I haven’t always been an avid reader and writer.
As I’ve aged, ever so gracefully I might add, I have grown into these roles. Gradually.
It’s kind of like growing into those pretty, glittery, bright red heels that you’d steal out of your mom’s closet as a little girl and try on. Wishing your feet were big enough to really wear them without tripping. Until one day, you find that your have grown enough that those shoes finally fit.
The problem is that even though those heels fit, they aren’t brand new anymore. Patches of glitter are missing; the red leather is muted and scuffed. Not too mention that the insides, well…they smell. Time for new shoes, ones that are more you. Shoes that are comfortable, stylish and cute. Shoes that you want to wear with every outfit you own. Shoes that one day will grow old and worn, but you will still love them.
I never grew into my mother’s shoes (I have incredibly small feet). I am actually glad for that. It makes me who I am, and although it took me longer than most to figure that out, I am unique and I am me. Sometimes it is very difficult to handle not fitting into a particular mold, to be different. People still question my choices, some thinking that I am too old to wear certain things or color my hair in a distinctive way. I am just being me.

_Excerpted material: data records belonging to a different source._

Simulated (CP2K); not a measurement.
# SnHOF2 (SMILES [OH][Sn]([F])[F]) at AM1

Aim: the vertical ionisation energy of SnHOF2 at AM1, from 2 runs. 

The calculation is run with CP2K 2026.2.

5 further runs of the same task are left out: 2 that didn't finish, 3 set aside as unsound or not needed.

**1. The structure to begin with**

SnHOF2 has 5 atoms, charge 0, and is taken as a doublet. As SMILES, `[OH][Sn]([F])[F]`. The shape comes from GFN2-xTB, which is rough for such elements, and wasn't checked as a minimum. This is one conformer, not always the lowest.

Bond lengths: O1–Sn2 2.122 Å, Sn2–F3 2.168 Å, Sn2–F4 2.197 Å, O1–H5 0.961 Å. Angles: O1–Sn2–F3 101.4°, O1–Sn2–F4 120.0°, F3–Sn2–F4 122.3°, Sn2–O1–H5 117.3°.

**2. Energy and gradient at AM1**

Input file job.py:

YA is where I find myself; my teen self. I can relate more to these stories than I can adult novels. YA stories help me to forgive my mistakes and accept all of the parts that made me who I am today. I continue to grow as a writer, which helps me to release those pesky voices in my head. Writing more contemporary realistic fiction is what’s comfortable. It’s my niche.
I tell stories of love gone wrong, fears of being accepted, not belonging. All those things I felt when I was a teen, and still as an adult. My one hope is to reach out and let teens know that what they are feeling is normal and that they are not alone. I kind of wish someone would have done that for me.
What shoes do I wear now? There are a few favorite pairs—UGG boots for those really cold days, cute UGG moccasins that my daughter keeps trying to steal, sexy gray heels for that rare night out, and my worn converse sneakers. Those are my shoes. The ones that fit me the best. The ones that my mother would never have worn. The shoes that show the real me.